How do you think hot swappable CPUs would work?

Burger@burggit.moe · 1 year ago

How do you think hot swappable CPUs would work?

RA2lover@burggit.moe · 1 year ago

Linux already has support for this, but it still has multiple limitations such as requiring multiple CPUs or including a hard limit for how many CPUs can be installed.

Assuming a consumer use case (single CPU socket, no real-time requirements) the easiest approach would be including an additional soft-off power state (S2/S3, but also setting the CPU into G3 and isolating things such as RAM), a way to prevent wake-up while the CPU is not connected, and a restart vector that lets the OS tell applications a CPU has been changed to let them safely exit code dependent on feature flags that may not be present. TPMs stay on the removed CPU, so anything relying on their PCRs gets hosed.

Burger@burggit.moe · 1 year ago

The Linux kernel once again amazes me. It seems to have absolutely everything. I tried looking to see videos of this in action from a hands-on perspective to see how this would work, but I get nothing but LTT clickbait garbage.

Marimfisher@burggit.moe · 1 year ago

Seems like one of those neat features that in reality would see little to no use. Without a rework of cpu cooling systems and installation structures, a “hot swap” of the cpu would take minutes to complete at the fastest, and realistically, there are few circumstances that would benefit from a hot swap. The only realistic scenario would be prosumer dual+ cpu boards that can shift the load, yet are still trying to maintain 100% online time but still cannot afford to just shift it to a second server temporarily.

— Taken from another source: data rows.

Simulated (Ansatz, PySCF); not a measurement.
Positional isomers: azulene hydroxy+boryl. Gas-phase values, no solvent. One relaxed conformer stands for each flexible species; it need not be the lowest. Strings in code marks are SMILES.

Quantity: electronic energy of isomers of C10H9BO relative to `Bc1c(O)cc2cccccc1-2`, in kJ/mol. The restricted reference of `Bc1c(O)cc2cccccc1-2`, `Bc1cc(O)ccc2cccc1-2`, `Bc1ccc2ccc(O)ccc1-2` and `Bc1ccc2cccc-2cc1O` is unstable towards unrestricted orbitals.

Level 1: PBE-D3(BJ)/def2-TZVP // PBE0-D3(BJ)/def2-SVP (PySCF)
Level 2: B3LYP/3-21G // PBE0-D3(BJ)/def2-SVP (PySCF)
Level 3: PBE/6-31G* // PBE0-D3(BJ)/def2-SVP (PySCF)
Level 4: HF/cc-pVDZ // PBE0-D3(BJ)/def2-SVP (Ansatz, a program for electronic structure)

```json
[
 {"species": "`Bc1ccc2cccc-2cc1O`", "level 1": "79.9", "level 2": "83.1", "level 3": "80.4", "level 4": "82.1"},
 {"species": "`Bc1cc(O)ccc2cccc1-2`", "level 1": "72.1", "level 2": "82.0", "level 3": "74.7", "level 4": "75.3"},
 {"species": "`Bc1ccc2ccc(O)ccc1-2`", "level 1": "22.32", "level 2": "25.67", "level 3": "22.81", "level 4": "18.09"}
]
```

Too stiff and unlikely to be used by the entry user, and not worth the risk for corporate entities that can afford to just have more servers with buffer to offline one for maintenance.

As for my thoughts on how it’d work, perhaps freezing the entire system somehow, and then dumping all buffers to RAM, then like RA2 said, slowly feeling out what you’ve got, and waking things up one at a time as the RAM buffer is loaded back in. I can only guess at the landmines you’d run into trying this in a live environment, with any slight deviation from what a process expected immediately hanging that process, if not the whole system. I’d guess the new CPU would need as much or more cache space, although I’m already reaching my computer infrastructure knowledge on the subject.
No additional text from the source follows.